In this model, the \(y_{i}\) are the observed data, \(x_i=(i-1)/n\) are the sample points, and \(\sigma \varepsilon _{i}\) is noise. The noise is assumed to be i.i.d. normal random variables in most cases. The function f is an unknown function of interest. We wish to estimate f and one can measure the performance of an estimate \({\hat{f}}\) by the expected global mean squared error,

$$\begin{aligned} R_n({\hat{f}},f)= {{\mathbb {E}}}\left\{ \frac{1}{n} \sum _{i=1}^n \left( {\hat{f}}(x_i) - f(x_i) \right) ^2 \right\} , \end{aligned}$$

the goal being to construct estimates that have “small” risk \(R_n\). In order to have some meaningful estimate according to this criterion, one must assume certain regularity conditions on the unknown function f, such as f belongs to some Hölder classes, Sobolev classes, Besov classes and so forth. When the regression function f is sufficiently smooth, efficient smoothing methods such as kernel, splines and basis expansions have received considerable attention in the nonparametric literature (see, for example, Green and Silverman (1993), Eubank (1999) and Härdle (1990) and references given therein). In contrast, which is the case of this paper, when the unknown function f, mostly smooth, is suspected to have few discontinuities, sharp spikes and abrupt changes, wavelet methods are very popular. The application of wavelet theory to the field of statistical function estimation with dyadic, equispaced data, was pioneered in Donoho and Johnstone (1995) and Donoho et al. (1995). The methodology includes a coherent set of procedures that are spatially adaptive and near optimal over a range of function spaces of inhomogeneous smoothness. Wavelet procedures achieve adaptivity through thresholding of the empirical wavelet coefficients. They enjoy excellent mean squared error properties when estimating functions that are only piecewise smooth and have near optimal convergence rates over large function classes. For example they attain optimal convergence rates of order \( \log (n) n^{-2s/(2s+1)}\) for the mean squared error risk when f is in a ball of a Besov space \(\mathcal B^s_{p,r}\) with a smoothness parameter s, which can not be achieved by any linear estimator. For a thorough review of wavelet methods in statistics and an important list of references the reader is referred to Antoniadis (2007).

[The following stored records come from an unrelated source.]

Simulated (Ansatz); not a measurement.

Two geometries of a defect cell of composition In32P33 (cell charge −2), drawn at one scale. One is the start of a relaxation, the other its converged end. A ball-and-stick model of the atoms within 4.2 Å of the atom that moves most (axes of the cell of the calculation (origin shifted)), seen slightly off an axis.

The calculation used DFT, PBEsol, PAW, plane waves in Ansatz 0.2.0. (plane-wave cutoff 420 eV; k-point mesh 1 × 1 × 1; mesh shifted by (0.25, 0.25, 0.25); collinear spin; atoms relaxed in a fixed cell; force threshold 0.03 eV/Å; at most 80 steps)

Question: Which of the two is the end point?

Despite their considerable advantages, however, standard wavelet procedures have limitations. It might be noticed that the vast majority of wavelet-based regression estimation have been conducted within the setting that the design points are fixed and equally spaced to enable the application of the discrete wavelet transform (DWT) to a compactly supported signal. Since this orthogonal transform is a matrix with dyadic dimensions, these methods have generally required a dyadic number of data points.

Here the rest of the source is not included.